Angels Fifth Starter: Who Ya Got?
The Angels are poised to enter the 2012 season with one of the top starting rotations in all of baseball. From spots 1-4, the team has great arms that could be aces on most other staffs around baseball with 2011 Cy Young runner-up Jared Weaver, iron-man Dan Haren, newly acquired C.J. Wilson, and Spring Training All-Star Ervin Santana. Each of the four finished in the top 14 of ERA last season and will continue to benefit from the pitcher-friendly confines of Angel Stadium. That group, minus Wilson, finished 2011 as the second best rotation in baseball behind only the Tampa Bay Rays, and will look to finish tops in 2012. The only question that remains about this starting rotation is who will throw fifth?
Entering the spring, it looked like journeyman Jerome Williams would take that role, but a strained hamstring has kept him from throwing since March 2. That’s opened the door for young hurler Garrett Richards to have himself a nice spring and stake his own claim for that spot in the rotation. Now, it’s being reported that the Angels are interested in brining in free agent Roy Oswalt, who would undoubtedly fit nicely into that number five hole. So, who’s it going to be when the regular season rolls around?
Williams entered spring as the favorite to man the back of the rotation, but issues with the hamstring have cast some doubts. He saw his first action March 26 in a minor league appearance. If that goes well, he should have enough time to work himself back into the big league lineup and stake his claim for the fifth spot in the rotation. At 30 years old, Williams has had a long, if not always illustrious, career. After a disappointing start to his highly anticipated career with the San Francisco Giants, Williams turned it around while playing overseas and has been popping up on minor and major league rosters ever since. His last major stint in the big leagues came in 2007 with the Washington Nationals, where he posted a 7.20 ERA with a 1.73 WHIP, while going 0-5 in six starts. After a couple years bouncing around the minors, Williams made a splash coming up for the Angels last season, posting a 4-0 record in six starts with a 3.68 ERA and 1.36 WHIP. That strong showing put Williams into the lead for the fifth spot this year. But was last season’s impressive showing a flash in the pan or an indication that Williams is finally putting all that experience of his to good use? Some work this spring would be helpful in answering that question, and he’ll have some ground to make up if he wants to be a part of the rotation when the games start to matter.

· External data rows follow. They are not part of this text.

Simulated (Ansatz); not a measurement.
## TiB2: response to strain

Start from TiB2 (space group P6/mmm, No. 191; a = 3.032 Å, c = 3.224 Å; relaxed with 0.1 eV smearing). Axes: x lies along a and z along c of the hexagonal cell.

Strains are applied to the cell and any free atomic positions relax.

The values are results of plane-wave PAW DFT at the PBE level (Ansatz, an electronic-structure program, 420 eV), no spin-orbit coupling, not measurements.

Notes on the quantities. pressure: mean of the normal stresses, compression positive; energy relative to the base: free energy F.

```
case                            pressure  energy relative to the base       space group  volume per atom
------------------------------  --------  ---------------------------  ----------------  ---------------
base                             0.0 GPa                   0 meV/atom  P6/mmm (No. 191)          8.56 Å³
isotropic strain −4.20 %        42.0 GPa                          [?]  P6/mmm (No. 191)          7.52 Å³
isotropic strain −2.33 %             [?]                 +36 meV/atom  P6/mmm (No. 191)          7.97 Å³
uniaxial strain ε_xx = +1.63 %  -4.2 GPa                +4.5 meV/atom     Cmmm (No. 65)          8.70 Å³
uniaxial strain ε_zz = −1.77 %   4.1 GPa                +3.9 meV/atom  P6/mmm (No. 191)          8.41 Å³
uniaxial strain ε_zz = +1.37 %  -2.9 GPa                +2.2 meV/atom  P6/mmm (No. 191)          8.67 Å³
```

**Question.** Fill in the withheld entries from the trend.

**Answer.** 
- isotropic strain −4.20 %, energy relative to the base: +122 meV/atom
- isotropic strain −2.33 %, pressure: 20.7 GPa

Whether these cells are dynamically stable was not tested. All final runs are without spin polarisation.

Richards, at 23-years old, is the young gun of the bullpen, and has seized an opportunity this spring with the injury to Williams to try and push his way into the majors perhaps a bit ahead of schedule. Richards spent most of last season at double-A Arkansas, and put together an impressive 12-2 record. When he got called up to The Show, Richards went 0-2 in 3 starts with a 5.79 ERA and 1.64 WHIP, but his raw talent is unmistakable. He’s been showing that talent this spring, pitching nine innings and giving up just two runs with a 7:1 K:BB ratio. The team undoubtedly would like to have Richards spend some time in triple-A Salt Lake to build on his success in double-A last season and continue to refine his pitches. While Richards is unquestionably in the Angels long-term plans for the rotation, but is the best option for their fifth spot this year? While Richards is making a push, and will be the team’s best option if Williams still isn’t ready to go and the team doesn’t bring in another pitcher in the next few weeks, the team would best be served if they could give the young right-hander an extra season of experience in the minors.
Until recently, Oswalt wasn’t really an option for the Halos. Oswalt’s age, at 34, has started to take its toll, as he’s experienced some health issues over the last few seasons. Oswalt has been working on recovering this offseason as he’s weighed his options in free agency. If Oswalt can regain his health, and if the Angels can lure him out west, Oswalt would join an already stacked rotation and make it one of the toughest one through five in baseball. Oswalt’s numbers in Philadelphia last season were not his most impressive, with just a 9-10 record, but posted a 3.69 ERA and a 1.34 WHIP in just 23 starts, his lowest total since 2003. While GM Jerry Dipoto has downplayed the Angels pursuit of Oswalt (he also downplayed the interest in Pujols, though), the move would be beneficial for both sides. Oswalt would be able to ease back into a starter’s role while only putting a back of the rotation innings-load on his aged wheels, while the Angels would sure up their fifth spot in the rotation until their younger prospects, like Richards, were ready for the majors.
So what will the Angels do? Well, as HH editor MJ said yesterday, the Angels should throw everything they can behind a play for Oswalt. He would solidify the Angels rotation and galvanize the unit into the best in baseball. That would also allow Richards to get some extra seasoning in the minors for another year and allow Williams to fill a long-relief/spot starter role for the Angels. Giving Richards time to mature in a positive and natural progression would benefit the Halos in the long run, and adding Oswalt would bolster their short term prospects of a deep playoff run in 2012.